Bishop Zinkula, who grew up on a farm in Linn County, said his dad and uncle strove to be good stewards of the earth in their farming practices. They had a sense about how their practices would impact the next generation of farmers, he said. They incorporated contour planting, set-aside acres, buffer zones and no-till farming and built dams to hold water back. He recalled that they received government funding as an incentive for some of those practices.

Russell is a strong proponent of financial incentives. Farmers are willing to make changes but the expense has to be manageable and realistic, he said. Earlier this year CNN contacted him, wanting to do a story about whether the disastrous winter storms and spring flooding had gotten Iowa farmers more concerned about the climate crisis.

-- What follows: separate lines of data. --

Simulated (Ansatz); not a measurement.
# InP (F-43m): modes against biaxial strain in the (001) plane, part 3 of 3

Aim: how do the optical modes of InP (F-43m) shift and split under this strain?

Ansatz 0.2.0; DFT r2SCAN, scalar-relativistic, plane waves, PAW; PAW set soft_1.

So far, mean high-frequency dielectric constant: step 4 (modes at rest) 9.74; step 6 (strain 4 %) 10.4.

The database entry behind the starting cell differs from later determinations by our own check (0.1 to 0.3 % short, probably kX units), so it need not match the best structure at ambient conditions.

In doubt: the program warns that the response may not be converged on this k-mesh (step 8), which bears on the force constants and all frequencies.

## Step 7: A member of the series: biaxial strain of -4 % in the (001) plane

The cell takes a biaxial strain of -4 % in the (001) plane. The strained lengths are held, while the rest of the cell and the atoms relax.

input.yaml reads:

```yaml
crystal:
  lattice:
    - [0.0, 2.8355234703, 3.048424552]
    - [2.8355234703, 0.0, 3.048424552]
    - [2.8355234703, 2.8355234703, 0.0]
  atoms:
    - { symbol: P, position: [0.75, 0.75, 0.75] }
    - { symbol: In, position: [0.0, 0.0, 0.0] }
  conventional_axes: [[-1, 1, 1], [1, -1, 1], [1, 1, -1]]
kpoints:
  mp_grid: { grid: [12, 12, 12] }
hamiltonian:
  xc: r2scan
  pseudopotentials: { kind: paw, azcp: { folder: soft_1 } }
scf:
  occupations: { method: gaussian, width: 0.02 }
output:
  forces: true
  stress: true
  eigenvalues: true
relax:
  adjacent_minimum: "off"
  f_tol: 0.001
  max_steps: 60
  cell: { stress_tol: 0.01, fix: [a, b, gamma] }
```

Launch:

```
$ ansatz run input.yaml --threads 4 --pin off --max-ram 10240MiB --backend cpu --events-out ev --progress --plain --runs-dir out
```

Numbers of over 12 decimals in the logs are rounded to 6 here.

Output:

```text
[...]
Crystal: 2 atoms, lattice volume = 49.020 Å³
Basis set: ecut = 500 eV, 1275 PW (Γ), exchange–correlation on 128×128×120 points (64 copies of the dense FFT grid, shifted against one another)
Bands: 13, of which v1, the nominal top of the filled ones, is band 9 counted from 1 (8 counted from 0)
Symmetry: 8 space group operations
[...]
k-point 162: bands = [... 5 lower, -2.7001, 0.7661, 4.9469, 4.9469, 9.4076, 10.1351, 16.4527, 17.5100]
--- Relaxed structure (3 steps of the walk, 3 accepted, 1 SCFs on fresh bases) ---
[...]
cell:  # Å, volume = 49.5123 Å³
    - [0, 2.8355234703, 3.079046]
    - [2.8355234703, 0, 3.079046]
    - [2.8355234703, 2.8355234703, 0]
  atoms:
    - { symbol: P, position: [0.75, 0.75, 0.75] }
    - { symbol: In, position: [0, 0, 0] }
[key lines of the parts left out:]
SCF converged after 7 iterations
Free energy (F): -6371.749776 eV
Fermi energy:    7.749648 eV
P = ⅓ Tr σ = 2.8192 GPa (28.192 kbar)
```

He convinced CNN representatives that they had the wrong narrative; the story should be about farmers’ desire to take a proactive approach to ensuring the future of their farms while also being good stewards of the earth. CNN took that approach in a video that included interviews with Russell and with a farmer from a neighboring farm.
In the video, Russell told the interviewer that Iowa IPL is working to “get farmers into leadership positions to make the case on how to incentivize farmers to innovate, define the problem on our own terms, not follow someone else’s, and then find a solution based on what we know we can do.”

Russell shared with Bishop Zinkula and Ferris four questions to help farmers and rural communities begin faith-based conversations about climate crisis and action:
How does God/your faith call you in your vocation as a farmer?

Last century one of the biggest problems facing the world was a need for a big increase in agricultural production to feed a growing population. This century the biggest problem facing the world is finding solutions to the climate crisis. How is God/your faith calling you to help solve the climate crisis?

What economic conditions would need to exist for you to respond to a call to climate action as a farmer?

What are some ways farmers can help promote the economic conditions to encourage agricultural solutions to the climate crisis?

Systemic change is necessary, but the conversation has to begin with farmers talking with each other, lifting up each other, Russell said. The climate crisis “is a perfect topic for Christian farmers because of their commitment to the Word of God.”

“In his encyclical letter ‘Laudato Si,’ a compelling call to care for the earth, our common home, Pope Francis builds on a long history of Catholic teaching,” Bishop Zinkula said. “Given the role that farmers play growing crops and raising animals, it is very important that they have a seat and voice at the table in the discussion about climate change.”

Russell spoke of another Iowa IPL initiative. This one involves getting 10 to 12 of Iowa’s religious colleges and universities to address climate change, first by asking their campus communities to reflect on the question: “As I discern my calling, how does my faith invite me to climate action?”

“That’s a question we should all be asking ourselves,” Russell said. He also invited Bishop Zinkula and Ferris to a Statewide Interfaith Gathering on Climate Action to be held Oct. 26 at St. Elizabeth Ann Seton Parish in Hiawatha.

“What Matt shared with us is very exciting!” Ferris said. “Iowa IPL will provide opportunities for Catholics and people of other faiths to talk about a priority we all share, Care for Creation.”

The Season of Creation

Pope Francis has designated the five-week period between World Day of Prayer for the Care of Creation (Sept. 1) and the Feast Day of St. Francis of Assisi (Oct. 4) as The Season of Creation. This observance offers “individual believers and communities a fitting opportunity to reaffirm their personal vocation to be stewards of creation, to thank God for the wonderful handiwork which he has entrusted to our care, and to implore his help for the protection of creation as well as his pardon for the sins committed against the world in which we live,” Pope Francis said.